That for me has the problem that it suggests elements on a pipeline can do the same operation on 2 threads simultaneously. (A ticket booth & worker never does more than one vehicle at a time in real life and in metaphor).
For that ticket booth analogy to work you need at least two sets of ticket booths A & B in series and then pose the case that while one car is doing A another car can use B. Thus making sure A and B are always utilised. Though that analogy runs rough shot over the fact that operations are pipelined and executed 'out of order' anyway.
These sorts of imprecise metaphors leave people to overestimate the possible gains of Hyperthreading.
Actually as I started reading I thought, this will be bad, but he got it spot on, yes he didn't mention the ticket booth guys are highly skilled and theres a coin slot either side so two bikes can go through, but the metaphor is fine.
THe problem with HT is, if you're only pushing cars though, you'll never see any improvement whatsoever(not quite true, the ability to hold more than one thread means if one stalls the other can keep going through, and I said stalls, which cars can do
), if you're running applications that are all like motorbikes you can get essentially a 100% speed boost.
The thing with HT is its highly dependant on what you're doing, Core 2 architecture(and, suprisingly little detail on anandtech about high level architecture on Sandybridge review not sure whats changes inside the interger cores) is essentially a 4 issue core. If you're got a thread that can use them all the core can't jam through another thread, simple as that, if an instruction is using 3 of the execution units and the second thread also wants to use 3 execution units, no deal, etc, etc.
However you're also limited to 2 threads, so if you have two threads both only needing one execution unit you're still wasting two others every clock. Sometimes you'll get no benefit, sometimes a large amount, sometimes very little, some programs consistantly get a small or large benefit, and some vary. The one thing HT can't EVER do and will never be able to is use the full width of the core at the same time by two threads. It will never exceed 4 execution units being filled with an instruction.

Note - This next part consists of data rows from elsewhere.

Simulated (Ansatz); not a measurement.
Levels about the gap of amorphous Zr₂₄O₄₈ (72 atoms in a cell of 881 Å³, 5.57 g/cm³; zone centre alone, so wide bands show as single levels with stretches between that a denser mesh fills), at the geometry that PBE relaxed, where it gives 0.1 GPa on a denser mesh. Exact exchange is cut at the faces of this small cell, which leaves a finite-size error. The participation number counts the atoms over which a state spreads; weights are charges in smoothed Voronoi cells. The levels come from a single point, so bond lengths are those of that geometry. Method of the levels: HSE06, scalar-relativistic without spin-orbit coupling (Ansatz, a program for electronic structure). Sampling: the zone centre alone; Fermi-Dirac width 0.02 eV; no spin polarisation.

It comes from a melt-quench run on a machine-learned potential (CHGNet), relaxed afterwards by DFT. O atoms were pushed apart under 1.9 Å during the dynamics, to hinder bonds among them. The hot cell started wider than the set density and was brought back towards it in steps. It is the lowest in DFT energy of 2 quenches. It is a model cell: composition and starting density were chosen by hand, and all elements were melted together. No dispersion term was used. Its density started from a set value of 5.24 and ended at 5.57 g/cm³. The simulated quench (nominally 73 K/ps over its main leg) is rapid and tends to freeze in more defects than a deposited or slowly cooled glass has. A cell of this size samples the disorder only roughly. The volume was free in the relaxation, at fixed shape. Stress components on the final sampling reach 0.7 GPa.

Where Bulldozer does well is, with only 5% die space, they jam another interger core in each module. Which will never suffer from HT issues, its always available.
There are downsides and upsides though, Bulldozer went with a 2 issue core from a 3 issue core in Phenom 2, so overall one P2 core had 3 execution units available per core, and each Bulldozer core only has 2, and a module with 2 cores can only handle 4 issues over two cores, while a dual core Phenom can do 6.
But thats not all bad news, hugely better/more aggresive prediction means those units are in use more often, better pipeline means they are in use more often, AMD reckons the 3rd issue was rarely ever being used anyway and you can easily with architectural improvements get more single thread performance from a Bulldozer core than a P2 core.
The biggest bonus of AMD's second core in the module strategy is size, nothing more or less. 5% extra die space, for an extra core in each module, is insane. With a p2 to double the core count you'd be increasing die size by a heck of a lot more than that. Keep in mind they are talking about total chip die space and cache/chipset takes up room, its 12% extra transistors or so to turn a single core module into a dual core module, thats still much much better than 100% which is the normal in these situations.
That basically means AMD will be fighting a quad core Sandybridge with a octo core Bulldozer, thats WAY smaller than an octo core Sandybridge would be.
Anyway, because its really a second core, rather than jamming a second thread through the same core, its ALWAYS available and it will give consistant performance on any given thread/instructions being used. It won't work sometimes and not other times. They are giving us a estimate that the extra core adds around 80% performance over a single core, because some of the logic is shared, but not not much.
80% extra performance all the time is better than -10 to +90% performance increase from HT, as its rarely anywhere near either extreme.
HT's very useful, real cores are better, HT on better cores is more useful than more worse cores, think quad core i7 vs hexcore p2.
Theres no real right or wrong approach here.
Intel's current design is a very wide issue core, which lends itself better to HT as many threads can't fill the execution units. Bulldozer has narrowed the execution units which would be awful for HT as the core will rarely not be fully utilised, while the narrowed core also makes it smaller, and means adding the second core adds very little in size.